Creating a graph of the rulebase

Thursday, December 2nd, 2010

To get a better overview of a rulebase you can create a graph that shows you the chain of normalization.

At first you have to install an additional package called graphviz. Graphviz is a tool that creates such a graph with the help of a control file (created with the rulebase). Here you will find more informaton about graphviz.

To install it you can use the package manager or the yum command.

$ sudo yum install graphviz

The next step would be creating the control file for graphviz. Therefor we use the normalizer command with the optionsĀ -d “prefered filename for the control file” and -r “folder of sampledb”

$ ./normalize -d control.dot -r /home/Test/messages.rb

Please note that there is no need for an input or output file.
If you have a look at the control file now you will see that the content is a little bit confusing, but it includes all information, like the nodes, fields and parser, that graphviz needs to create the graph. Of course you can edit that file, but please note that it is a lot of work.

Now we can create the graph by typing

$ dot control.dot -Tpng >graph.png

dot + name of control file + option -T -> file format + output file

That is just one example for using graphviz, of course you can do many other great things with it. But I think this “simple” graph could be very helpful for the normalizer.

Please find below a sample for such a graph, but please note that this is not such a pretty one. We will update that graph as soon as we have a adequate one. Such a graph can grow very fast by editing your rulebase.

graph sample
Click to enlarge.

Creating a rulebase

Tuesday, November 16th, 2010

A first example for a rulebase you can download at
http://blog.gerhards.net/2010/11/log-normalization-first-results.html

I will use an excerpt of that rulebase to show you the most common expressions.

rule=:%date:date-rfc3164% %host:word% %tag:char-to:\x3a%: no longer listening on %ip:ipv4%#%port:number%'

That excerpt is a common rule. A rule contains different “parts”/properties, like the message you want to normalize (e.g. Host, IP, Source, Syslogtag…)

All rules have to start with “rule=:

The buildup of a property is as follows

%field name:field type:additional information%

field name -> that name can be free selected. It should reflect the content of the field, e.g. src-ip for the source IP. In common sense, the field names should be the same in all samples, if the content of the field means the same.

field type -> selects the accordant parser

date-rfc3164: date in format of rfc3164

ipv4: ip adress

number: sequence of numbers (example: %port:number%)

word: everything till the next blank (example: %host:word%)

char-to: the field will be defined by the sign in the additional information (example: %tag:char-to:\x3a%: (x3a means ":" in the additional information))

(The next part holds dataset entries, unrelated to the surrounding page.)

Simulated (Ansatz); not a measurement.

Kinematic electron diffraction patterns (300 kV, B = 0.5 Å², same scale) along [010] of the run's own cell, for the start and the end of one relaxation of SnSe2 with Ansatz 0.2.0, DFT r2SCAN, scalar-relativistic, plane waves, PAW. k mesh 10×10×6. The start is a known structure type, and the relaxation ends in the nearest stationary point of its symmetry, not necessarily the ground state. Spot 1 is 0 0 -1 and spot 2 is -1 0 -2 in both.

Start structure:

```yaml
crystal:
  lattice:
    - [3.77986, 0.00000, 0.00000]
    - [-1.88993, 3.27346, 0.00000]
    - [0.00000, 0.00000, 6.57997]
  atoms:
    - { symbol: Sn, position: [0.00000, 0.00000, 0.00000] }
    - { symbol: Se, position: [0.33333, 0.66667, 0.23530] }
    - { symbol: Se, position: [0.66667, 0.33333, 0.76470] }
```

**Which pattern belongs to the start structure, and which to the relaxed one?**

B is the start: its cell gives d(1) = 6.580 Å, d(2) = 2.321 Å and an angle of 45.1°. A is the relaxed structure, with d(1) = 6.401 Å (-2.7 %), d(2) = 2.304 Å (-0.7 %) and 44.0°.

additional information -> dependent on the field type; some field types need additional information

In our example we have some more information that is used as “simple text”. That parts are exactly like the parts in the messages and are not selected by a property.

Very important:

In the field type “char-to” you can use any item that is on your keyboard. In the case shown above, the item “:” has to be escaped with it’s ANSII version. Other characters do not have to be escaped.